This module covers techniques for aligning language models with human preferences. While supervised fine-tuning helps models learn tasks, preference alignment encourages outputs to match human expectations and values.
Typical alignment methods involve multiple stages:
- Supervised Fine-Tuning (SFT) to adapt models to specific domains
- Preference alignment (like RLHF or DPO) to improve response quality
Alternative approaches like ORPO combine instruction tuning and preference alignment into a single process. Here, we will focus on DPO and ORPO algorithms.
If you would like to learn more about the different alignment techniques, you can read more about them in the Argilla Blog.

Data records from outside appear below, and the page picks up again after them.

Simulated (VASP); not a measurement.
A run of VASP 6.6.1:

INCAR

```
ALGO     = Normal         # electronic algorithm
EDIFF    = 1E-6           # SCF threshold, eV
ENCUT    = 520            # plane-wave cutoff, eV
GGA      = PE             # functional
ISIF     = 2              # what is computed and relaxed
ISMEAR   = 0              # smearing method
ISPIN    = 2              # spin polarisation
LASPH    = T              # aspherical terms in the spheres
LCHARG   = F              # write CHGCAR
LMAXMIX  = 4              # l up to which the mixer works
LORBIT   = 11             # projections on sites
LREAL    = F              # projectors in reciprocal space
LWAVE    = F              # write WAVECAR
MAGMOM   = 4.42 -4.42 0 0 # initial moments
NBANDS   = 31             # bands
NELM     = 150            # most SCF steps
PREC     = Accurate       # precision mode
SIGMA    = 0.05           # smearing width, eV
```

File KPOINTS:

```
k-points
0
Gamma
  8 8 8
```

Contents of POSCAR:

DPO simplifies preference alignment by directly optimizing models using preference data, eliminating the need for separate reward models and complex reinforcement learning. This makes it more stable and efficient than traditional RLHF.
Key benefits:
- No separate reward model needed
- More stable training process
- Lower computational requirements
ORPO introduces a combined approach to instruction tuning and preference alignment in a single process. It modifies the standard language modeling objective by combining negative log-likelihood loss with an odds ratio term on a token level.
Key innovations:
- Unified single-stage training process
- Reference model-free architecture
- Improved computational efficiency
ORPO has shown impressive results across various benchmarks. Better performance on AlpacaEval compared to traditional methods. Strong results on MT-Bench, even without multi-turn training. Effective across different model sizes (125M to 1.3B parameters).